Uliana and Alina are two women from Ukraine who have been a couple for over a decade, but they had to keep their relationship a secret until they fled war and moved to Ireland last year. This St Patrick’s Day marks one year since they landed safely on the Emerald Isle, and we are delighted that they wanted to share their story with GCN.
The pair met online through a dating website called Mamba while they were living in their home nation. They exchanged messages and went out for tea, chatting effortlessly for hours. After that initial meeting, they continued to meet up again and again, dating privately and pretending to be friends. They were able to live together in Kyiv, the capital city of Ukraine, but they couldn’t tell anyone that they were a couple. They said, “To everyone else, we were sisters, we were friends. For ten years!”
When Russia invaded Ukraine in February last year, the couple made the decision to move away. It was very difficult to leave their families behind, as they decided to remain in Ukraine, but living in Ireland allowed them to get married in November 2022, something they had previously only dreamed of.
Their families in Ukraine know they are together in Ireland and probably assume that they are a couple, but they never speak about it. For now, their wedding remains a secret, but the pair hopes that after the war, they can return home and share the news of their marriage. GCN spoke with the couple to hear more about their story of leaving Ukraine, and their experience of finding community in Ireland.

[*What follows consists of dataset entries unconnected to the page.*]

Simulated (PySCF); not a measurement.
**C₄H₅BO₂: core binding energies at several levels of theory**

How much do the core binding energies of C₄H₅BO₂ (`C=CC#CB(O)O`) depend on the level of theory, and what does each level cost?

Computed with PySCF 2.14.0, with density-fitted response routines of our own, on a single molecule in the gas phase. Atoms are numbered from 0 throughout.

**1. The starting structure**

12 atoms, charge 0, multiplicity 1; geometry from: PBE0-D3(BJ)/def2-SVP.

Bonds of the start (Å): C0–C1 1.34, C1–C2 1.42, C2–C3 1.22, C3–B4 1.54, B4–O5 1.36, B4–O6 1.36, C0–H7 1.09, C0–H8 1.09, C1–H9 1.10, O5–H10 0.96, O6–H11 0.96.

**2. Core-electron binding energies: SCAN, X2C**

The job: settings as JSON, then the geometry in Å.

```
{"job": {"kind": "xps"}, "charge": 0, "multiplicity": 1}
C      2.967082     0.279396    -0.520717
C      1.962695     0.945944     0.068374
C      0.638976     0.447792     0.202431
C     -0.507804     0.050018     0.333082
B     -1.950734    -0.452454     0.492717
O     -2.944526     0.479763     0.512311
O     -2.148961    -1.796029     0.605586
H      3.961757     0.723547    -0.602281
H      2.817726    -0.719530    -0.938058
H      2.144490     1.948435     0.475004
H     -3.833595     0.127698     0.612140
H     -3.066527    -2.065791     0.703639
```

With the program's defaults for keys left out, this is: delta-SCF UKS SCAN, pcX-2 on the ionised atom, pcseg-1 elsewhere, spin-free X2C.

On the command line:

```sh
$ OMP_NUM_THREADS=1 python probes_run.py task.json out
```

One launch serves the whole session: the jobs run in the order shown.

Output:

How did you feel when you moved to Ireland?
We came in March on St Patricks Day. It was very cold, and the Irish people are amazing because they don’t feel the cold. For the first few months, we lived in County Clare, which was a shock after Kyiv!
This is a completely different life: measured, calm. Everything was very interesting and beautiful. We had never seen such a huge beach by the ocean with so many people walking their dogs at the same time. Kilkee is a paradise for dogs, where they can run freely along the beautiful beach and feel happy.
How did you find queer community?
When we arrived in Ireland, we were accommodated in a beautiful place called Clare near the ocean. After some time, we learned that in Ireland, we have the same rights as heterosexual people, and we wanted to meet someone who could support us in this direction, so we found LGBT Ireland online and wrote Collette a letter.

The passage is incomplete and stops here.